Growing Older: A Life in Alaska’s Rainforest by Margo Wasserman Waring
Margo Waring’s poetry is tuned to the pitch and roll of the seasons. Just as spring returns cyclically to Southeast Alaska’s beaches, forest paths, and mountain peaks, youth too ebbs and flows in the present tense, permeating old age. In this, these poems teach us to let memory carry us forward with the same agility that it carries us back. I will listen to my stream, writes Waring. Hear it dissolve in the sea.
— Corinna Cook, author of Leavetakings
Margo Waring writes beautifully of place, time, memory, and aging. Her years of attention to the changing seasons and climate of southeast Alaska uncover, like March’s melting snows, her awareness of life’s gifts and the losses that come to us all.

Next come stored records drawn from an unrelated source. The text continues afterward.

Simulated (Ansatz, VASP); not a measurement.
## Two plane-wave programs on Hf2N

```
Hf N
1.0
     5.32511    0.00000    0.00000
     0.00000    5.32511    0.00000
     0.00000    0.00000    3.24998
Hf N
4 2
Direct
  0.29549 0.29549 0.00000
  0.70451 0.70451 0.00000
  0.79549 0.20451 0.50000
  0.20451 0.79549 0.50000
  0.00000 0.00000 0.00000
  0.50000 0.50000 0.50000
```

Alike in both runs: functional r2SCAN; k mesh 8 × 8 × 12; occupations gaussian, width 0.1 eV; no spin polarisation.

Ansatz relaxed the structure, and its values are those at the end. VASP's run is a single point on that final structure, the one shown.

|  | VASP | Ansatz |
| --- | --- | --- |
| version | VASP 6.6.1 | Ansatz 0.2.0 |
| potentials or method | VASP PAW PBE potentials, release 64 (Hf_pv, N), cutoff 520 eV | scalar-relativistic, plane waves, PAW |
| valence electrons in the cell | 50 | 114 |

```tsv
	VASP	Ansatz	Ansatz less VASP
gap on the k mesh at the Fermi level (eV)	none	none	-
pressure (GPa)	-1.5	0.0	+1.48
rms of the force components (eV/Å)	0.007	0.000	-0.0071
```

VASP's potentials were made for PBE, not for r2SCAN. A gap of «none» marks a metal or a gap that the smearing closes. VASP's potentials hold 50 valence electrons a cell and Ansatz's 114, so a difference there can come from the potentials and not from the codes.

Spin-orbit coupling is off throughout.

— Nancy Lord, former Alaska writer laureate and author of Fishcamp, Beluga Days, and pH: A Novel
Cirque Press Author — Margo Wasserman Waring
A decision to move to Alaska for a year or two changed the direction of Margo Wasserman Waring’s life from an academic career path to something richer and more varied. Margo grew up in working class Brooklyn with her parents and twin brother and began an academic life (New York University, University of Illinois, University of Wisconsin) of study and teaching. Wanting to move to the West Coast, she and her then husband detoured to Alaska in 1969, anticipating an adventure for a year or so. She still lives in Juneau, Alaska where she worked as a legislative staffer, policy analyst and planner in state government in natural resources, environmental conservation and health services until her retirement. Post retirement gave her more time for public service and activism, serving on the local school board and focusing her activism on the League of Women Voters and climate emergency. She shares her life with her husband, Douglas Kemp Mertz, son, Edward Mertz, and several beloved dogs. Inspiration to write poetry came later in her life. Margo is forever grateful for the encouragement and support of her writers’ group. Margo’s poetry has been published in Cirque, Tidal Echoes, Alaska Women Speak, electronic venues, and locally at Bus Omnibus and Writers Weir.